As for the poems themselves, they are boxlike, consisting of seven occasionally enjambed lines with an italicized undertitle below. The relationship of the title to the poem it underscores is deliciously inconsistent. Sometimes, the undertitle will provide the metaphorical key to the poem one has just read, as in this poem which appears in the first sequence:
because they crawl flat on their
bellies held only by the
brittle voice of another
down here on earth it’s heads names
ads hear-say in place of steps
it weighs or it jams too much
to groove with the jellyfish
Here a series of phrases establish a sideways, horizontal motion which stresses the difference between above and below, bottoming out in the final image of those depth-traversers, “the jellyfish.” The undertitle, “roofers,” appears as the “answer” to the riddle of the brief poem whose lines could be re-read as riffing off their crawling figures; at the same time, the image of the roofers sprawled like benthic life opens up a vista across rooftops of an urban seafloor, which by implication reworks the sky as sea.

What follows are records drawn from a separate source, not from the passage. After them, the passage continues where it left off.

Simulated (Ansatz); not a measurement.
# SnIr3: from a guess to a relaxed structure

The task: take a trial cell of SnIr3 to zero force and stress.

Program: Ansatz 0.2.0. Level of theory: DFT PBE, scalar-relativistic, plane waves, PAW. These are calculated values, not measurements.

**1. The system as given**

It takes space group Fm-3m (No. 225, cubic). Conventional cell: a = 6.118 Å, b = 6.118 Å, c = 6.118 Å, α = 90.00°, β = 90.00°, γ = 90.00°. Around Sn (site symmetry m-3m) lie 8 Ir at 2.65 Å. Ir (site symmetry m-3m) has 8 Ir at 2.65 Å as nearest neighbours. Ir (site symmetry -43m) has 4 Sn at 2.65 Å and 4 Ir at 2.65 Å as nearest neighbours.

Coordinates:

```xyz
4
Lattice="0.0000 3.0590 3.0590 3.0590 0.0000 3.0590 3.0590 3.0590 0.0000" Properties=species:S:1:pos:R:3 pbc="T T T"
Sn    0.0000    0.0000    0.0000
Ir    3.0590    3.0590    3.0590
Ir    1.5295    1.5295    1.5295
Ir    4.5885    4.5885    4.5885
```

Other poems in OXO posit a less apposite relationship between the poem and its title:
there’s still the liquid pleasure
of the demonstration of
the insult gratuitous
as stomping on cherries as
pissing on a tree you find
enough to cry over in
the gas good the sausage bad
Here the undertitle seems like a detail pulled out of the “demonstration” scene recorded (and the word “demonstration” seems to pun at the poem’s overall interest in demonstrating a writing as well as a seeing process). At the same time, the status of the undertitle as a command is like a second movement for the poem, a second speech act which veers off in another direction. The undertitle is more pointed, more concise than the verse, which gets diffused in bourgeois matters of stomping fruit or eating a disappointing lunch. In this case the undertitle has linguistic activity apart from just explaining the poem or renaming it. It throws a dart in another direction.
If there is one shortcoming in the poems of OXO, it is that they more than occasionally charm. The petite, humorous poems have the cleverness of bonbons. A rotation through the poems of Parisian types (the gallery owner, the cafe owner, the street vendor) and sites (the cafe, the cinema, the ground floor shops) plus a piquant concern with literature give the poems a definite Decadent flair. Yet Alferi’s tongue is firmly in-cheek on the subject of national/literary lineage:
ah how these lines of whalebone
unfold are read and refold
with the faint sound of firing
a salute when it’s just wind
without rain the reverence
for this foolish foolscap and
its morose literature
Indeed, it is through their lack of ponderousness that the poems of OXO escape the heavy savor of Decadence.
Finally, while total experience of OXO casts the reader as a habitual flaneur/voyeur, a concern with cinema and its ability to create an illusion of motion from a series of static units runs through the volume and proposes, by implication, an alternate version of the book in which the individual poems form a continuous thematic or narrative motion. For the most part, OXO resists this engineered arc. However, and tellingly, in the central section of the book, cryptic photographs by Susan Doppelt are annotated by a series of undertitles which may be read together and thus add up to the kind of seven-line poem found elsewhere. This central section, then, represents a recycling and remaking of the energies employed through the rest of the book, here compressed and pressed into tantalizing service of the visuals. Alferi’s ability to render his intellectual and aesthetic speculations in productively mutating forms leaves the reader hopeful for a future installment, and indebted to Cole Swensen for the intelligence, flexibility, dedication, and skill she brings to these translations.